American composer John Adams (b. 1947) made his name in minimalism. He brought the contemporary into contemporary opera by using recent historical events (Nixon in China, The Death of Klinghoffer, Doctor Atomic) for his subject matter.
His work in smaller genres, such as chamber music has been much more limited, with only 10 works under that heading. One of those is his Chamber Symphony, written in 1992.
Commissioned by the Gerbode Foundation of San Francisco for the San Francisco Contemporary Chamber Players, the work posed a problem for Adams. Finally inspired by the eponymous work by Arnold Schoenberg (the Chamber Symphony No. 1, Op. 9, written in 1906) and, oddly enough, the music for the 1950s cartoons his son was watching in another room, Adams was able to create a work that combined Schoenberg’s ‘hyperactive, acrobatic, and not a little aggressive’ music with the ‘hyperactive insistently aggressive, and acrobatic’ cartoon music. Most of his music is large-scale, involving, as he said ‘broad brushstrokes on big canvasses’. Smaller works at the time also promoted the use of mass sonorities. Now, Adams was going after the transparency and greater mobility that a chamber piece would provide.
Other pieces of music for small ensembles, including Milhaud‘s La Creation du Monde, ballet music written for a small orchestra of 18 players; Stravinsky’s Octet and Histoire du Soldat, for a septet of instruments and a trio of actors; and Hindemith‘s Kleine Kammermusik, for 5 players, gave Adams more models for small ensemble writing.

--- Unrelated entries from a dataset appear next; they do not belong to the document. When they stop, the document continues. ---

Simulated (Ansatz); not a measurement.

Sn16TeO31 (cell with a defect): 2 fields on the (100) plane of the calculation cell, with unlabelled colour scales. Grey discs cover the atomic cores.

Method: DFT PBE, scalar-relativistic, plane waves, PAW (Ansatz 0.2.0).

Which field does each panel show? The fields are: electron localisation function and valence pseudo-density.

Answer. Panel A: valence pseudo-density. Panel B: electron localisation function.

The work is in three movements, unlike Schoenberg’s, which is in 1 movement but with five subdivisions built into that movement, each with a contrasting mood. The first movement, entitled Mongrel Airs, was originally entitled Discipliner et Punire (Discipline and Punish) before the new title came, ‘to honour a British critic who complained that my music lacked breeding’.
John Adams: Chamber Symphony – I. Mongrel Airs (Ensemble Modern; Sian Edwards, cond.)
The second movement, the longest of the piece, seems to wander about – the bass may be walking, but the trombone melody over the top seems directionless.
John Adams: Chamber Symphony – II. Aria with Walking Bass (Ensemble Modern; Sian Edwards, cond.)
One reviewer noted that the last movement ‘leaves the listener with the unsettling impression that the music is being played backwards’. As befits its title, it’s active and moving, with the expected abrupt stops.
John Adams: Chamber Symphony – III. Roadrunner (Ensemble Modern; Sian Edwards, cond.)
The orchestration for the work largely follows that of Schoenberg for winds and strings, but has the addition of brass instruments, percussion, and an electronic tape.
The composer acknowledges the intrinsic difficulty of the work: ‘Instruments are asked to negotiate unreasonably difficult passages and alarmingly fast tempi, often to inexorable click of the trap set’. The work was recognized as being a change of style for minimalist Adams because of its complex rhythmic and harmonic elements. A follow-up work was written in 2007 with the name Son of Chamber Symphony.